Schedule dbt ETL Transforms with DataPallas — OLTP to OLAP on Autopilot

Virgil

Virgil

Schedule dbt ETL Transforms with DataPallas — OLTP to OLAP on Autopilot

You've set up CDC replication from your OLTP database to ClickHouse. You've written dbt models that transform raw tables into a clean star schema — dimensions, facts, analytical views. Everything works when you run docker compose run dbt-transform run manually.

Now you want it to run automatically. Every hour. Or every 15 minutes. Without installing Airflow, Dagster, or any other orchestrator.

DataPallas includes a built-in cron scheduler that does exactly this. One line to uncomment, one cron expression to set — your dbt transforms run on autopilot.

What It Does

The DbtHelper runs your dbt transforms via Docker Compose:

docker compose run --rm dbt-transform run

This is the exact same command from the ETL setup guide. The helper adds:

  • Structured logging — stdout and stderr captured in the application log
  • Error handling — if dbt fails, the error is logged with exit code and output
  • Flexibility — pass any dbt arguments you need

How to Enable It

Step 1: Ensure dbt Is Configured

Follow the Configure dbt Transforms guide first. Make sure docker compose run dbt-transform run works manually before scheduling it.

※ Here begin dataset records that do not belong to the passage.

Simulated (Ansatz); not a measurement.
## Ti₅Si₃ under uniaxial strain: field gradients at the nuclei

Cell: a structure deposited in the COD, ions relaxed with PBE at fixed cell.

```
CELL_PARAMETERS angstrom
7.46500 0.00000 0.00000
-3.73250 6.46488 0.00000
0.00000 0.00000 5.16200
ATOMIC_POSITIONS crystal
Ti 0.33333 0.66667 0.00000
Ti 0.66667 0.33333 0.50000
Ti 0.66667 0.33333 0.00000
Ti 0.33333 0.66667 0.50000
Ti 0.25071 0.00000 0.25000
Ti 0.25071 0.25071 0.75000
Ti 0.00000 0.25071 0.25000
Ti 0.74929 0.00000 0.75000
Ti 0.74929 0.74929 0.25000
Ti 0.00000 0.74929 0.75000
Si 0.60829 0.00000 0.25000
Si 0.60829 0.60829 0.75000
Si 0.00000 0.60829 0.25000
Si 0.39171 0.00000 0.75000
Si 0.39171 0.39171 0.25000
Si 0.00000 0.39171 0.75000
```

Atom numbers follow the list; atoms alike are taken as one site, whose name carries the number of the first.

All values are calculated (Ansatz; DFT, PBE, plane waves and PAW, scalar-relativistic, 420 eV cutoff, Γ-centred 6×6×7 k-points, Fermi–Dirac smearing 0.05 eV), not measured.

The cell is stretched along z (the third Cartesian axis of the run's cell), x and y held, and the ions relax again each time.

Step 2: Copy the Example Files into src/

The cron job and helper are shipped as ready-to-use examples in src-examples/. Copy them into src/ to activate:

cd _apps/flowkraft/bkend-boot-groovy-playground
 
# Copy the cron scheduler and dbt helper
cp -r src-examples/src/main/groovy/com/flowkraft/bkend/crons/ \
      src/main/groovy/com/flowkraft/bkend/crons/
cp -r src-examples/src/main/groovy/com/flowkraft/bkend/helpers/DbtHelper.groovy \
      src/main/groovy/com/flowkraft/bkend/helpers/

Step 3: Uncomment the Schedule

Open src/main/groovy/com/flowkraft/bkend/crons/crons.groovy and uncomment the @Scheduled line:

// @Scheduled(cron = "0 30 * * * *")  // Every hour at :30
void runDbtTransforms() {

Change it to:

@Scheduled(cron = "0 30 * * * *")  // Every hour at :30
void runDbtTransforms() {

Step 4: Customize (Optional)

The default runs all dbt models. You can customize:

void runDbtTransforms() {
    // Run all models (default)
    DbtHelper.run()
 
    // Run specific models only
    DbtHelper.run('--select dim_customer fact_sales')
 
    // Run only models with a tag
    DbtHelper.run('--select tag:hourly')
 
    // Full refresh (drop + recreate tables)
    DbtHelper.run('--full-refresh')
 
    // Run with a specific target profile
    DbtHelper.run('--target production')
}

Any argument you'd normally pass to dbt run works here.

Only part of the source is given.